Alison Brie says her success is a fluke, but her accented acting in this month’s The Five-Year Engagement proves that fortune favors the prepared.For several weeks early last year — and for no reason in particular — Alison Brie would transform herself from a born-and-bred Californian into a full-fledged Brit for a few minutes each morning. On a lark, she started popping an English-accent CD into her car stereo on her way to work, with no plans to use her new skill for anything specific.
So when, a few weeks into her informal training, Brie’s agent called in a slight panic asking her to prepare an English lilt for a table read of this month’s The Five-Year Engagement, Brie didn’t sweat it one bit.
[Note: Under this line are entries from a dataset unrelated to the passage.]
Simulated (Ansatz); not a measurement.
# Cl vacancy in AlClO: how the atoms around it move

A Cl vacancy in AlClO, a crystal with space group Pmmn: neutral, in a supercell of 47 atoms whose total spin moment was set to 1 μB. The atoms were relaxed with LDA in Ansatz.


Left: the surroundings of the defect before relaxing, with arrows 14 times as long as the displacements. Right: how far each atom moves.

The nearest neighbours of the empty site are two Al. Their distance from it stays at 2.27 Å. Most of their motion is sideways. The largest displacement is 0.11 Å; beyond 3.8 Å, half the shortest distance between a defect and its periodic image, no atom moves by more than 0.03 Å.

“I thought, ‘Oh, how perfect,’ ” the 29-year-old actress recalls. “It felt like it was meant to be.”
Brie stars as the sister of Violet Barnes (Emily Blunt), a bride-to-be whose nuptials to her fiancé (Jason Segel) are continually delayed. To perfect the accent, Brie worked closely with a dialect coach prior to filming, and during production, she received audial instruction from her on-screen sis.
“Emily had made a tape for me just telling a story so I could start listening to her accent,” Brie says. “At the end of it, she would give me this little pep talk: ‘All right, Alison, you’re going to nail it.’ And I was like, ‘Yeah, I am!’ ”
Brie’s forays into film — which include this year’s Save the Date, another wedding flick that debuted at Sundance — were pre-empted by small-screen parts that earned her plenty of praise and scores of loyal fans. One of the first was Trudy Campbell, the wife of a 1960s advertising exec on AMC’s Mad Men, which premiered its fifth season last month. Brie won’t offer up any hints about the new season — not that she could if she wanted to; the lauded show is notoriously tight-lipped with its storylines.
“It kind of makes it more honest,” she says. “Because, if you look at the past few seasons, Trudy doesn’t know what’s going on.”
To top it off, Brie is balancing another regular gig — as Annie on NBC’s critical darling Community — leaving her with a packed schedule that has forced her to master time management. Just a few years removed from her days doing regional theater in California, she is amazed how such good fortune befell her.
“Total dumb luck,” she says. “It was like throwing spaghetti at a wall. I don’t know how I got so lucky to land all these amazing projects.”